[gPXE] interrupt disabling in pxenv_undi_isr()
Michael Brown
mbrown at fensystems.co.uk
Tue May 18 14:41:46 EDT 2010
On Tuesday 18 May 2010 16:00:17 Alex Zeffertt wrote:
> I've noticed in pxe_undi.c that when the NBP calls PXENV_UNDI_ISR:START
> interrupts get disabled. They are only re-enabled when the NBP calls
> PXENV_UNDI_ISR:GET_NEXT and this returns DONE because there are no more
> packets.
>
> What happens if a packet is received by the NIC between when
> PXENV_UNDI_ISR:GET_NEXT calls netdev_poll() and when
> PXENV_UNDI_ISR:GET_NEXT returns DONE?
>
> Would the NBP lose the interrupt and not know that it needs to call
> PXENV_UNDI_ISR:START again?
No. If the driver is written correctly, then this mechanism is race-free.
If a packet arrives after the driver's poll() routine has acknowledged the
interrupt, then it will re-assert the interrupt condition within the NIC.
This will result in a fresh interrupt as soon as interrupts are re-enabled, so
no events are lost.
For this to function correctly, the driver and hardware must exhibit the
following properties:
1. It must be possible for the hardware to support the notion of a pending
interrupt that is masked out and so not asserted onto the PCI bus. Most cards
will support this; the typical legacy interrupt mechanism is to have an
internal read-clear (or write-clear) register that represents the state of
whether or not the card *wants* to assert an interrupt, and this is gated by
the overall interrupt mask register before it reaches the PCI INT# line.

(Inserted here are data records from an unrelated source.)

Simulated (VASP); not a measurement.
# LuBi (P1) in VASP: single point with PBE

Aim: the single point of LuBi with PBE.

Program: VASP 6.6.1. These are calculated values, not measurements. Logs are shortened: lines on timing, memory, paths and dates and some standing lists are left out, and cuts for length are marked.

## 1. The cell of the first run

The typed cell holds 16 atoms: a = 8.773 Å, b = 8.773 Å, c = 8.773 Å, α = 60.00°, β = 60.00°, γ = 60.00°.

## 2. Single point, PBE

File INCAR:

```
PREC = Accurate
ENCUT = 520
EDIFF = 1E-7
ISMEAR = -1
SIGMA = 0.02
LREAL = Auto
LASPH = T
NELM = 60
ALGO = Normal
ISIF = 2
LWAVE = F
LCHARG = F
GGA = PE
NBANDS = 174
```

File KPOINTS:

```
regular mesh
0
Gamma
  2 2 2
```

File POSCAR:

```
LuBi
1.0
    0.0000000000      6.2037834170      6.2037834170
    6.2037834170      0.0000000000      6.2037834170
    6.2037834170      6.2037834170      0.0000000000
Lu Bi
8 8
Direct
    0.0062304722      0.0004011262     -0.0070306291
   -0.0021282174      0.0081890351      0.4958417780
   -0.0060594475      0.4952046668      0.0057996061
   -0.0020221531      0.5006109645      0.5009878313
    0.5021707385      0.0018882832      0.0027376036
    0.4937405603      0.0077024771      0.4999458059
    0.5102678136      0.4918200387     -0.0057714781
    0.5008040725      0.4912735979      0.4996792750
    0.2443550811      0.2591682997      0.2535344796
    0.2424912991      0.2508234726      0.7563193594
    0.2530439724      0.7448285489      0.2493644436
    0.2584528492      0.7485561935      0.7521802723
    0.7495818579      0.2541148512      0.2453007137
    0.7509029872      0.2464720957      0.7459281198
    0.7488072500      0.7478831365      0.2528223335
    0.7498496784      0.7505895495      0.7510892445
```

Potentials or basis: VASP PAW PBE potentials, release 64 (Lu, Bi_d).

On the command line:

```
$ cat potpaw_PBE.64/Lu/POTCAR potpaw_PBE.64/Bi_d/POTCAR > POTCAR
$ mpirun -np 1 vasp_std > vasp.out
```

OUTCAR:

2. The driver's poll() routine must be written so that the interrupt
acknowledgement happens *before* descriptor rings etc are checked.
Some cards use more sophisticated interrupt mechanisms (e.g. involving writing
a consumer counter value to an internal register, rather than simply
acknowledging all events); separate reasoning will apply here but the end
result should still be race-free operation.